The Georgetown men’s basketball team (18-5, 8-4 Big East) gave the second-best team in the country all they could handle on Wednesday night. But Syracuse handled the Hoyas in the post when it counted, and that was all that mattered.
In a game that saw 18 lead changes and no margin greater than six points, overtime seemed inevitable. The Orange (24-1, 11-1 Big East) ultimately prevailed in the extra period, 64-61.
The Hoyas proved that they more than belonged on the court with the Orange, dominating the boards and mostly neutralizing Syracuse’s vaunted fast break. However, the Orange’s interior defense, led by Brazilian 7-footer Fab Melo, denied the Hoyas the easy buckets they needed to win.
Georgetown’s failure down low was glaring on the stat sheet. Freshman big man Mikael Hopkins saw 19 minutes, his most yet in conference play, and was 1-for-8 from the field. Senior center Henry Sims had an even worse night, going 1-for-12 from the field while struggling to stay on the court with foul trouble.
“He missed a bunch of lay-ups,” head coach John Thompson III said of Sims. “The ball just wouldn’t go in. He was getting the ball in pretty good position, right under the basket, right under the rim. I have to go back and look at the tape and debate and argue whether he was bumped or when he wasn’t bumped, but at the end of the day, he got it right there and the ball didn’t go in. It happens sometimes.”
Melo, the Orange’s sophomore center, wasn’t always causing the Hoyas’ misses down low, but it often felt that way. The big man played 39 minutes and posted 11 points, seven rebounds, and six blocks.
“He’s just a big force down low,” freshman forward Otto Porter said. “He’s big—he can cover up a lot of space.”
Other than their performance under their basket, the Hoyas were as good as they could have hoped to be. Even if they couldn’t finish, they moved the ball effectively against Syracuse’s 2-3 zone defense, and they took control on the boards, outrebounding the Orange 52-35. The team even managed to weather a seven-minute stretch where its two seniors, Sims and Jason Clark, sat on the bench with foul trouble.

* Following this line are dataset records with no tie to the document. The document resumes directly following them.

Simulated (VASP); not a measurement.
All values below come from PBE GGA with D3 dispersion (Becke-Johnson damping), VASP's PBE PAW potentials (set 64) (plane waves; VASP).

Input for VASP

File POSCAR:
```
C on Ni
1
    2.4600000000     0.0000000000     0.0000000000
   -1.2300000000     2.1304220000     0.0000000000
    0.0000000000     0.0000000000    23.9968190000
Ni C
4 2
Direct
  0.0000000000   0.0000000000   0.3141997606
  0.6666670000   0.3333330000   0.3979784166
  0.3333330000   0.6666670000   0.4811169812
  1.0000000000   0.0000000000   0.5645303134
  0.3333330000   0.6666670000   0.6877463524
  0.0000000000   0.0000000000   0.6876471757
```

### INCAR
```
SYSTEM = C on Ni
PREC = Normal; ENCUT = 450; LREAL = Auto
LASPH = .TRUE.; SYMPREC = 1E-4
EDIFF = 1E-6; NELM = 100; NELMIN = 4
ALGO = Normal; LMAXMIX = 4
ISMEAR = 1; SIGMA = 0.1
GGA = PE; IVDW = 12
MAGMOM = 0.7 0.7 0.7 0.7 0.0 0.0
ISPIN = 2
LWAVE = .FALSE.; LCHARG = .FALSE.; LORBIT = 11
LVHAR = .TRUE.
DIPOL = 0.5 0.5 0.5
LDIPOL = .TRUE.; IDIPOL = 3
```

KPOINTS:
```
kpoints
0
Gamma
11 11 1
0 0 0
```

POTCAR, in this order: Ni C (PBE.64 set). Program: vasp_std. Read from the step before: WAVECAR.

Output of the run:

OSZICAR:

Porter led the Hoyas on the glass, grabbing 13 rebounds to go along with his team-high 14 points. Junior forward Hollis Thompson also had a double-double with 10 points and 10 boards.
“This is a disaster game as far as I’m concerned,” Syracuse head coach Jim Boeheim said. “I’m very disappointed, at this stage of the year, to get beat like that on the boards. You can miss shots—that’s part of the game—but you’ve got to find a way to rebound the ball better.”
While the Orange were hopeless on the boards, senior forward Kris Joseph compensated for his teammates’ deficiencies by simply putting the ball in the basket. The D.C. native torched the Hoyas for 29 points on 9-for-20 shooting, including 6-for-11 three-pointers.
“Kris bailed us out,” Boeheim said. “He made some shots for us. Nobody else really looked comfortable shooting the ball.”
Georgetown left Joseph wide open numerous times on the perimeter. He eventually punished them, making four of his last five threes, including the game winner with 29 seconds left in overtime.
That still left the Hoyas with plenty of time to tie the game. Their last possession went awry from the start, however, when Thompson was not allowed to check into the game coming out of a Hoyas timeout after not making it to the scorers’ table before the buzzer.
“I shouldn’t comment on Hollis not getting in,” Thompson III said after the game.
Without the sharpshooting junior, Thompson III said the plan was for Clark to work off a screen at the top of the key. But the Syracuse defense never allowed that play to develop, forcing Clark to dribble around the perimeter where he was eventually tied up by Orange guard Scoop Jardine, leading to a turnover with five seconds to go.
The Hoyas were left heartbroken while the 27,820 fans in attendance celebrated Boeheim’s 880th career win.
“It’s always fun to come up here and play in this atmosphere,” Clark said. “You do want to get a win for the last time you’re playing a team, so that’s heartbreaking. But we’ve just got to move on and take it one game at a time.”